Brian Bannister explains some of the main considerations when specifying motors for applications in food production environments. 

Electric motors are ubiquitous in food and beverage manufacturing plants, undertaking duties such as driving conveyor lines through to functions such as mixing, blending, chopping, weighing, coating, packaging and labelling.

However, in addition to specifying a motor that provides the required motive power other factors should also be taken into account. These include efficiency, hygiene and reliability to minimise downtime and maximise commercial benefit.

European directives are imposing increasingly higher motor efficiency requirements. Currently, for 3-phase applications between 0.75 and 375kW, the motors can be either IE2 when used with a variable speed drive (VSD) or a minimum of IE3 compliant if connected direct on-line only. However, if motor manufacturers or distributors held motors of lower efficiency in stock at the time the new energy efficiency requirements came into force then these motors are still acceptable.

Some motor companies are now also offering motors that meet the EU’s higher efficiency levels as defined in the IE4 and IE5 standards. While no date has been set for these to become obligatory they do serve to establish benchmarks and enable motor manufacturers to attribute recognised efficiency levels to their products.

An innovative approach to achieving these higher efficiency levels is the use of permanent magnet technology which can offer much more than greater energy efficiency and the resulting reduced running costs. They are also smaller and lighter than equivalent power rated standard motors.

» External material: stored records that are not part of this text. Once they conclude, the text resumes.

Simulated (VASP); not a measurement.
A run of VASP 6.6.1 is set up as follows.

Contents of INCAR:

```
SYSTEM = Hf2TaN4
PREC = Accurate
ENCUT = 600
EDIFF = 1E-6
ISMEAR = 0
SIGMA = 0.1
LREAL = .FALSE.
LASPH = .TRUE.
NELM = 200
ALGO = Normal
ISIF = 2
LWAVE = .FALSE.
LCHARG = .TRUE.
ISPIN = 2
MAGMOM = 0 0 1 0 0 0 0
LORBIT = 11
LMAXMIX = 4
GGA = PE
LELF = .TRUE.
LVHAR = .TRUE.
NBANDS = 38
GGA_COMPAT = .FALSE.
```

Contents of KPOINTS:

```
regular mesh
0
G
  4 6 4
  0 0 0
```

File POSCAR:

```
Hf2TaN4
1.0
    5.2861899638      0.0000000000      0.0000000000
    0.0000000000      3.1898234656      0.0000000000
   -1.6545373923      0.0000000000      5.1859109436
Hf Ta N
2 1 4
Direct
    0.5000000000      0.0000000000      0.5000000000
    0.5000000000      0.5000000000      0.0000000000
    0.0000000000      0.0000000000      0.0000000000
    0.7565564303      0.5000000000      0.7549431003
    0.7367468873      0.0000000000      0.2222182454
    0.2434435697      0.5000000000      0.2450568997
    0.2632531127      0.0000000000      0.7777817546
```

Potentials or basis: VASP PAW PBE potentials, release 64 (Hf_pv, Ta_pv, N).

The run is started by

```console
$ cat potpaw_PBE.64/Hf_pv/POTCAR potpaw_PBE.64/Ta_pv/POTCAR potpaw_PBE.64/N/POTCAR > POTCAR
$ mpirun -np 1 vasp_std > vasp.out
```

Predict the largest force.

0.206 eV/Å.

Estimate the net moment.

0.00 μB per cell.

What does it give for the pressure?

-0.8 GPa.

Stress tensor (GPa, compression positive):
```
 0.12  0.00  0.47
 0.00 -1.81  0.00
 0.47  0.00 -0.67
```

A standard 5.5kW 112 frame IEC motor, for example, might weigh 34kg while a comparable hybrid 5.5kW motor comes in a 90 frame and weighs only 16kg. Again, a standard 7.5kW unit comes as a 132 frame and weighs 53kg while the alternative hybrid comes as a 112 frame and weighs just 26kg.

This means that machinery could be made lighter and/or more compact which, together with the energy saving, could contribute significantly to reducing the whole life-cycle cost.

Further, replacing an IEC standard motor with such an alternative could significantly up-rate the machinery’s performance. For example, by replacing a standard 132 frame 7.5kW motor with similar frame size hybrid permanent magnet alternative, with an output up to 30kW, equipment could benefit from an increase of power input of up to 400%, providing the system and application permit it.

For the maximum energy cost saving benefit from the higher efficiency, of these motors, they are best employed on continuously running operations.

Hygienic considerations
A big consideration when specifying any product for use in food production environments is hygiene. Consequently, stainless steel has a dominant presence in the manufacture of machines and equipment for this industry. To complement the use of stainless steel there are also stainless steel motors and gearboxes available. 

One breakfast cereal producer, for example, has saved over £4,000 in 12 months by swopping two ordinary motors for two stainless steel motors. This saving resulted purely from reducing maintenance engineering costs and does not include the savings arising from uninterrupted production.

Stainless-steel motors can be cleaned using commonly used cleaning liquids and when IP69/66K compliant they can be pressure washed in-situ on machines. Consequently, there is no need to remove these motors for cleaning avoiding lost production due to down time and avoid associated engineering costs. They also help to eliminate the dubious practice of ‘bagging’ critical motors prior to cleaning.

Stainless steel motors also eliminate any issue relating to rust and peeling paint which removes those risks relating to food contamination, particularly when sited above processing lines. 

In addition, helping to avoid contamination risk, the stainless-steel bodies are typically smooth bodied - with no cooling fins or other crevices that can harbour potential contaminants. In many instances, the motor name plate details are also etched directly onto the body to eliminate the usual name plate fixings and their potential contamination risks.

Brian Bannister is a motor specialist at Lafert Electric Motors.